Were he to take office, he would be doing so at a moment where the human race is considering the possibility of its extermination and thinking about ways to survive. In that conversation about survival, the Internet takes part of the center stage. It is not only a critical tool for education and information on our present and future but the communications tool in the struggle to have a future.
It is here that Sanders can mark his progressive territory because the Internet is so important to people's lives and our movements of struggle. If Sanders is serious about this "political revolution" he talks about and has yet to really define, we're going to need the Internet to make it happen.
So the question is how good are Bernie's politics on Internet issues. The answer is better than any other candidate's. On issues of the Internet, Bernie is a vocal and public supporter of the Internet's progressive movement but he's not yet a leader. Whether he becomes a leader may impact the Internet's freedom and, in the process, his own presidential aspirations.
There are three major Internet issues that every candidate must take up: net neutrality, universal access and privacy. These issues define not only how we use the Internet (and how much we can use it) but what communications in our future world will look like: a question that will define what our world looks like.
None of the candidates speak much about these issues except Sanders and that alone makes him unique and way ahead of his opponents. That his positions and statements reflect progressive thinking on almost all the issues makes him even more attractive.
Net Neutrality
Sanders has been an advocate of net neutrality since the issue seriously arose.
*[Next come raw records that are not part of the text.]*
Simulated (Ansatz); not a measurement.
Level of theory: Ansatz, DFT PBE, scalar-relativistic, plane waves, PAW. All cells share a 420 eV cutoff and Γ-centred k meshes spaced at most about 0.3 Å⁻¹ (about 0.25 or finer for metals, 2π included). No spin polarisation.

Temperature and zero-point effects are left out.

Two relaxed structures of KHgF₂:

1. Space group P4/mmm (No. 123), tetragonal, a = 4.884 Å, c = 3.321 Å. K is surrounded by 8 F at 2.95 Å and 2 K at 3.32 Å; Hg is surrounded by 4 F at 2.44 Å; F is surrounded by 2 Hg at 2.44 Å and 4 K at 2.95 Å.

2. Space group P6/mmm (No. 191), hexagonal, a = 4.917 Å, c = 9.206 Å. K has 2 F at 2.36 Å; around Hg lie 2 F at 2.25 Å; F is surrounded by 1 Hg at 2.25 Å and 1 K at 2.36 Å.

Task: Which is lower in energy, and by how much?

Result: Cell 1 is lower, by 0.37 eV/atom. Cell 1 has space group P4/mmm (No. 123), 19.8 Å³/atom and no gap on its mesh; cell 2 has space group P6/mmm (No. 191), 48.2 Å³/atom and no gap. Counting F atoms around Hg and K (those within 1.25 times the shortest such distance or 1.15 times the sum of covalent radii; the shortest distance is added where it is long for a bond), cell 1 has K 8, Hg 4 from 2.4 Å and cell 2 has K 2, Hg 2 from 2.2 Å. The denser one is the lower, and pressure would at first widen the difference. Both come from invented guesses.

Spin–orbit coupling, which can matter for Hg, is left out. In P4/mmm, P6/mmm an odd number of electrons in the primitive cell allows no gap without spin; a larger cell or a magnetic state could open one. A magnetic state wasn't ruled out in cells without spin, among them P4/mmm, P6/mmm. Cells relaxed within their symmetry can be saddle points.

To quickly summarize, net neutrality is the principle that internet service providers should treat all data that travels on their networks equally. You pay for your connection -- and usually the amount you pay defines your connection's speed -- and then everything that flows into your computer should flow at that speed. If there's a variation, it should be due to network conditions, traffic or some other act of god or technology but never an outcome of a company policy. No website is allowed to pay more to stream content faster.
The principle (which the FCC made law last year) protects smaller websites since, without net neutrality, content providers could be charged for speed. Larger sites would be able to pay while smaller ones (like This Can't Be Happening!) probably wouldn't...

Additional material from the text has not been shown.